4th Sunday after Pentecost – June 16, 2024

Mark 4:26-34

26Jesus said, “The kingdom of God is as if someone would scatter seed on the ground,27and would sleep and rise night and day, and the seed would sprout and grow, he does not know how. 28The earth produces of itself, first the stalk, then the head, then the full grain in the head. 29But when the grain is ripe, at once he goes in with his sickle, because the harvest has come.”
30He also said, “With what can we compare the kingdom of God, or what parable will we use for it? 31It is like a mustard seed, which, when sown upon the ground, is the smallest of all the seeds on earth; 32yet when it is sown it grows up and becomes the greatest of all shrubs, and puts forth large branches, so that the birds of the air can make nests in its shade.”
33With many such parables he spoke the word to them, as they were able to hear it; 34he did not speak to them except in parables, but he explained everything in private to his disciples.

 

The Gospel of the Lord

Praise to you O Christ

 

Today we heard Jesus say that the kingdom of heaven is like a mustard seed that when it has grown becomes the greatest of all shrubs.

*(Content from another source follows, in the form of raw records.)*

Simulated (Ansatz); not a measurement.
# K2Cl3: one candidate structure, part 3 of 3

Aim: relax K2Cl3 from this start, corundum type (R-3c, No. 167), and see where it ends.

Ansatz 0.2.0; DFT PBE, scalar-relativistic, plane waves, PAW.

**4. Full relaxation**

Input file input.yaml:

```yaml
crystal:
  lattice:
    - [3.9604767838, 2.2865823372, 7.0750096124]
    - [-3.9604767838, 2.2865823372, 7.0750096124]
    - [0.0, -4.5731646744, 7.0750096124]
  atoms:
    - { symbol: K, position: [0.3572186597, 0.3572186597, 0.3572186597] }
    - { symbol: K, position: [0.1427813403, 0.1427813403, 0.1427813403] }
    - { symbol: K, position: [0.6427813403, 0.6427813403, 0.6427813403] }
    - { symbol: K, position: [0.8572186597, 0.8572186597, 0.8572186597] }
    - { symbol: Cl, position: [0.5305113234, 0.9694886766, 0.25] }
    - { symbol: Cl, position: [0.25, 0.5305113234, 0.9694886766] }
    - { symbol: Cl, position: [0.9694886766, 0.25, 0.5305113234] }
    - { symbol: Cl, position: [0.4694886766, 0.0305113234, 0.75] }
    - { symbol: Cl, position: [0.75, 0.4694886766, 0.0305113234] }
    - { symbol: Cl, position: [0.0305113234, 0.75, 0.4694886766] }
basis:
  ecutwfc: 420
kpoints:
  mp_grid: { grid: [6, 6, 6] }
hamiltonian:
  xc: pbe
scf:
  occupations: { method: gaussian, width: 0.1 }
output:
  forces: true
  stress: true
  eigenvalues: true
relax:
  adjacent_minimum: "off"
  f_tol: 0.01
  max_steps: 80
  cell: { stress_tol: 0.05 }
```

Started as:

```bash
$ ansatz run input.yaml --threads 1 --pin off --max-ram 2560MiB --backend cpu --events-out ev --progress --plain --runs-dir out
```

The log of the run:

  • The greatest of all shrubs?
  • What kind of kingdom is this?
  • Yet he says Heaven’s kingdom is like Shrubs.
  • We may think that the kingdom of God should follow our value system.
  • And be powerful and impressive and shiny.
  • But that is not what Jesus brings.
  • Jesus brings a kingdom ruled by the crucified one.
  • Spread throughout with mercy rather than power.
  • The Kingdom is always found in the unexpected.

 

The Lord be with you.

And also with you.

 

Jesus talked again and again about the kingdom of heaven and found any image available to tell us how to spot it – like:

  • A little yeast leavens the whole loaf…a woman searches until she finds a lost coin…a father throws a festive banquet for a most unworthy son who has returned home…shepherd leaves all the sheep to seek one lost sheep…a wounded insider is helped by an unworthy outsider…a mustard seed grows into a treehouse for birds…the poor – crippled – blind and lame are brought in to a great dinner party…the humble sinner is justified – not the proud law-keeper…a poor and hungry beggar lies in the bosom of Abraham.
  • And spotting these images is important.
  • And the reason it is important is because there are two kingdoms.

 

OK…remember the Alleluia chorus in Handel’s Messiah?

  • For the Lord God omnipotent reigneth: Hallelujah!
  • The kingdom of this world is become the kingdom of our Lord…And of His Christ…And He shall reign forever.
  • OK then…there is the kingdom of heaven and there is the kingdom of this world.
  • Not as in the world God created and called good.
  • But the kingdom of this world we created for ourselves.
  • The world according to us.

 

I randomly ask people what they believe the Kingdom of this world is like.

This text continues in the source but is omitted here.